The critique that follows thus leaves aside the scientific debate, focusing on the broader societal issues for the non-scientists, engineers and environmentalists.

As mentioned in the introduction, the book was written in the context of the oil industry commissioning its own scientists to study man-made effects on the environment. There was, in the earlier example of Rachel Carson’s Silent Spring and the subsequent disinformation spread by the chemical industry (6), a warning for Lovelock on how the oil and gas industries may behave.

At the heart of the discussion is a moral argument on how to treat our environment, and it is perplexing throughout the book to read examples of non-human processes being likened to human activity. Despite Lovelock protesting that he does not mean to attribute agency and intention to non-human life, nevertheless the analysis throughout compares industrial activity with natural activity by plants and animals. I do not grant the assertion that all human activity is natural and thus part of Gaia; respiration and other natural human activity would be comparable to plants and animals, but modern industrial activity is something of an entirely new and incomparable magnitude in the natural world. Furthermore, we partake in other unnatural activities based on intangible concepts such as money, politics and luxury. The environment is usually outside the system boundary in these and thus I feel that the book failed to fully grasp the problem.

In the broader field of paradigm shifting “great ideas”, the book also falls short with hardly any deep sociological or theological development. This is especially surprising given Lovelocks’ exhortation in the preface for the need for moral guidance. The great world religions and humanism have had an influential hold over human behaviour and there is little if any proposition of an alternative way of behaving.
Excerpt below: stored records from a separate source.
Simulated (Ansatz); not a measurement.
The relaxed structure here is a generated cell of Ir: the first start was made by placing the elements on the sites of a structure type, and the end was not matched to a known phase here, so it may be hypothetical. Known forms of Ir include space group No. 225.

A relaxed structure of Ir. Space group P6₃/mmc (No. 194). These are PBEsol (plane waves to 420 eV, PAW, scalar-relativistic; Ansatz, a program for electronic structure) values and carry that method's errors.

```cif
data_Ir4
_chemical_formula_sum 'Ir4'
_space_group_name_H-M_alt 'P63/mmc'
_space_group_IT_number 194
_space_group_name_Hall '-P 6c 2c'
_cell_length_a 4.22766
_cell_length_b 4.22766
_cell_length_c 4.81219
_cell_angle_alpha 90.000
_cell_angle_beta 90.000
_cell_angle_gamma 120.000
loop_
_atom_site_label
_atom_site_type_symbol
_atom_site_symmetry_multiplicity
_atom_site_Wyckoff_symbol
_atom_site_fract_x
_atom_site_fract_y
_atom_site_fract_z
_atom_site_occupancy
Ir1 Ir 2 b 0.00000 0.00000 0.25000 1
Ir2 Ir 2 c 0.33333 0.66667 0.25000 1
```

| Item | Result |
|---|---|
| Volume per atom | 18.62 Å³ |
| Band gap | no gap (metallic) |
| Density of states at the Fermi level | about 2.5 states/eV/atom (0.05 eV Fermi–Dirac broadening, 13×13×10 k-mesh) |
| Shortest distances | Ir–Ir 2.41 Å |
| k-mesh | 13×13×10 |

Instead Lovelock proposes to take Garrett Hardin’s view of life (p.116), one that is deeply pessimistic, Eurocentric and hardly a recipe for a collective “us”. The vast majority of humanity is deeply religious, and Hardin’s views will not be acceptable to them as the proposed solution. Indeed, 11 years prior to the publication of Gaia, Seyyed Hossein Nasr in Man and Nature argued that the ‘ecological crisis is only an externalization of an inner malaise and cannot be solved without a spiritual rebirth of Western man’ (7). Lovelock’s interest in a holistic system completely misses any consideration of the internal workings of human beings and the Gaia theory does not address the spiritual vacuousness of modern needs and desires.

Indeed, this internal human flaw is exploited by oil majors who used the uncertainties and planetary regulation modes of thinking introduced by science to deny, doubt and delay action on tackling emissions. Lovelock himself was possibly an unknowing complicit party in this as his sailing trips were financed by Royal Dutch Shell (8).

To close, the book leaves an impression of uncertainty for engineers, as industrial activity may or may not impact Gaia. We are told to trust in a scientific dogma which can dispense of weak hypotheses and uncover the truth of Gaia i.e., we must wait for more scientific development and answers. If I were an engineer at an oil refinery there would be no real urgency and cause to change course. To quote Kotter's framework for change, the first step ‘establish a sense of urgency’ is missing (9).

There can be no prescription, no set of rules for living within Gaia. For each of our different actions there are only consequences (p.132).

There is also no independent account taken for the effect of human action, in the form of misbehaviour, greed, or excessive consumption. There are no charges taken against the behavioural trends or philosophical and religious dictates that have governed human life in the last century such as Christianity, Capitalism, or Marxism.

The final idea of a whale knowing a bicycle design in the last pages is absurd and a surprising ending unrelated to the preceding ideas in the book. This leaves the moral seeker without a full sense of conclusion and questioning the meaning and relevance of such an image, an apt summary of Gaia.


REFERENCES
1.      Banerjee, N., Cushman Jr., J.H., Hasemyer, D. & Song, L. (2015) Exxon: The road not taken. 2015. Available from: https://insideclimatenews.org/book/exxon-the-road-not-taken/
2.     Stanford University (n.d.) Earth system science: Stanford Doerr School of Sustainability. [Online]. Stanford Earth | School of Earth, Energy & Environmental Sciences. Available from: https://earth.stanford.edu/ess.
3.     Latour, B. (2017) Facing gaia: Eight lectures on the new climatic regime; trans. by Catherine Porter. John Wiley & Sons.
4.      Rockström, J., Steffen, W., Noone, K., Persson, Å., et al. (2009) ‘A safe operating space for humanity’. Nature. 461 (7263), 472–475. DOI: 10.1038/461472a.
5.      Harvard University (2012) Gaia hypothesis. 2012. School of Engineering & Applied Sciences.
6.      Carson, R. (1962) Silent Spring. Boston, MA, Houghton Mifflin Company.
7.      Nasr, S.H. (1968) Man and nature: The spiritual crisis in modern man. Dunstable, England, ABC International Group.
8.      Aronowsky, L. (2021) Gas guzzling gaia, or: A prehistory of climate change denialism. Critical Inquiry. 47 (2), 306–327. DOI: 10.1086/712129.
9.      Kotter, J. P. (1996) Leading Change: An Action Plan from the World's Foremost Expert on Business Leadership, Boston, MA: Harvard Business Review Press. ISBN: 9780875847474

Lovelock, J. (2000) Gaia: A new look at life on Earth. Oxford, Oxford University Press.